Alibaba Buys Back Big, Reuters Reports US-Listed Companies Preparing For PCAOB Review
Asian equities were largely higher despite the US’ Fed Chair driven downdraft led by Hong Kong, Japan and India. Alibaba (BABA US, 9988 HK) announced it would increase its buyback program from $15B to $25B, having already bought back 56.2mm shares for a $9.2B. This was a very deliberate sign from the company they believe their stock is inexpensive. As Deputy CFO Toby Xu stated: “Alibaba’s stock price does not fairly reflect the company’s value given our robust financial health and expansion plan.” Well said Toby! The company also announced that Borje Ekhold, President and CEO of Ericsson, will retire from his post as an independent advisor to the board and be replaced with Weijian Shan, executive chairman of the highly respected alternative asset manager PAG. The news lifted Alibaba HK by +11.2%.

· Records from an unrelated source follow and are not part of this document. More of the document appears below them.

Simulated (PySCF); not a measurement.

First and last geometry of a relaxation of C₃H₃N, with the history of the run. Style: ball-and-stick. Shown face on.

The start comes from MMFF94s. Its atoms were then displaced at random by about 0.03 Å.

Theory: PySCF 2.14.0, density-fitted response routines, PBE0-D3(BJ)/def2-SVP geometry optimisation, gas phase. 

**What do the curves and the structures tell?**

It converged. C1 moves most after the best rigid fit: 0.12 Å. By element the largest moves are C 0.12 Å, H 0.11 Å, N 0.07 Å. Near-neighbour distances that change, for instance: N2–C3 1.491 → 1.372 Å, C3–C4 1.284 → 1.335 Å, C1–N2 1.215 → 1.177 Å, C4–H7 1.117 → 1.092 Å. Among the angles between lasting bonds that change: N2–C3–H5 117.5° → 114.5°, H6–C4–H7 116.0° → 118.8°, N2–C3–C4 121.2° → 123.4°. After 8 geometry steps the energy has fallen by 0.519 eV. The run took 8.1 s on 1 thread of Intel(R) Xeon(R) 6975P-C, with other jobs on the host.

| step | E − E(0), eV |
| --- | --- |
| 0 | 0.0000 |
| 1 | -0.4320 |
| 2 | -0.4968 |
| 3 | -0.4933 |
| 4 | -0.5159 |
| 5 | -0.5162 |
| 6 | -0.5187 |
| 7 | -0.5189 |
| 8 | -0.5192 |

This morning, Reuters is reporting that the China Securities Regulatory Commission (CSRC) has told several US-listed Chinese companies to prepare broader disclosures in anticipation of adhering to the US Public Company Acounting Oversight Board’s (PCAOB) audit review. If true, this would a strong step in solving the Holding Foreign Companies Accountable Act (HFCAA). That would be very much in line with our thinking that, amongst the China ADRs, the private companies have nothing to hide and should be able to comply with the HFCAA. Let’s hope the story, attributed to “sources” is true! Yesterday’s post-China close statement from the State Council reiterated support for the economy through “monetary policy tools” while avoiding “flood-style irrigation” i.e., targeted stimulus versus a broad interest rate cut.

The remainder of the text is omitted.